Nadav Amit Oct. 25, 2021, 4:19 p.m. UTC | #5
> On Oct 25, 2021, at 7:20 AM, Dave Hansen <dave.hansen@intel.com> wrote:
> 
> On 10/21/21 5:21 AM, Nadav Amit wrote:
>> access_error() currently does not check for execution permission
>> violation. 
> Ye
> 
>> As a result, spurious page-faults due to execution permission
>> violation cause SIGSEGV.
> 
> While I could totally believe that something is goofy when VMAs are
> being changed underneath a page fault, I'm having trouble figuring out
> why the "if (error_code & X86_PF_WRITE)" code is being modified.

In the scenario I mentioned the VMAs are not changed underneath the
page-fault. They change *before* the page-fault, but there are
residues of the old PTE in the TLB. 

> 
>> It appears not to be an issue so far, but the next patches avoid TLB
>> flushes on permission promotion, which can lead to this scenario. nodejs
>> for instance crashes when TLB flush is avoided on permission promotion.
> 
> Just to be clear, "promotion" is going from something like:
> 
> 	W=0->W=1
> or
> 	NX=1->NX=0
> 
> right?  I tend to call that "relaxing" permissions.

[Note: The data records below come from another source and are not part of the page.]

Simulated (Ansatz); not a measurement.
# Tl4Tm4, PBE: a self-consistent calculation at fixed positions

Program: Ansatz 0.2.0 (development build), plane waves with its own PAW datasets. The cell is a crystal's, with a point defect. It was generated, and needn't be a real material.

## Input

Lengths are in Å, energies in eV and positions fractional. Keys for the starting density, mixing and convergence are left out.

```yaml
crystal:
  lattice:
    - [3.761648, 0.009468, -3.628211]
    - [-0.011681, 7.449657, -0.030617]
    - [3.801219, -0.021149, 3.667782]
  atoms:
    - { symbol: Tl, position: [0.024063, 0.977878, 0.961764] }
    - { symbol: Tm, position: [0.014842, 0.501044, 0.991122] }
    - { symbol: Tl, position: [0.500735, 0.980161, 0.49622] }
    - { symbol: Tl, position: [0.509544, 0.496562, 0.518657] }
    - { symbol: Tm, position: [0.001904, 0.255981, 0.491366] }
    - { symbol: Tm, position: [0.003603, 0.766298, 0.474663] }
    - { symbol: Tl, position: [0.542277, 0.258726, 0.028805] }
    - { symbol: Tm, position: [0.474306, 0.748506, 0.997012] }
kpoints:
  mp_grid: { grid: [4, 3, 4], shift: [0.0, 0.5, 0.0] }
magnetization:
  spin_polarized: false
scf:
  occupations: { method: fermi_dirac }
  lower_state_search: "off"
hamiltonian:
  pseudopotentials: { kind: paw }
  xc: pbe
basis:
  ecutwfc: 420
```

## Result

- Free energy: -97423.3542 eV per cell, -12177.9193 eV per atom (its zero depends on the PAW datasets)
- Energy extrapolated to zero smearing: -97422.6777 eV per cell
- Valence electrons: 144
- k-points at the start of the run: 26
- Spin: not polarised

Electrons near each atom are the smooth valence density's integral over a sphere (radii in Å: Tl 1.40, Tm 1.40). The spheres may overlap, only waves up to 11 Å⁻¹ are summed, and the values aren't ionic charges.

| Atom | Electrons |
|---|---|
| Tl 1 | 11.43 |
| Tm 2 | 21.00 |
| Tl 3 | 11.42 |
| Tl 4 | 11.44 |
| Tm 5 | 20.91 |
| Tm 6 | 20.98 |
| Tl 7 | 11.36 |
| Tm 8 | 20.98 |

I specifically talk about NX=1>NX=0.

I can change the language to “relaxing”.

> 
> Currently, X86_PF_WRITE faults are considered an access error unless the
> VMA to which the write occurred allows writes.  Returning "no access
> error" permits continuing and handling the copy-on-write.
> 
> It sounds like you want to expand that.  You want to add a whole class
> of new faults that can be ignored: not just that some COW handling might
> be necessary, but that the PTE itself might be out of date.    Just like
> a "COW fault" may just result in setting the PTE.W=1 and moving on with
> our day, an instruction fault might now just end up with setting
> PTE.NX=0 and also moving on with our day.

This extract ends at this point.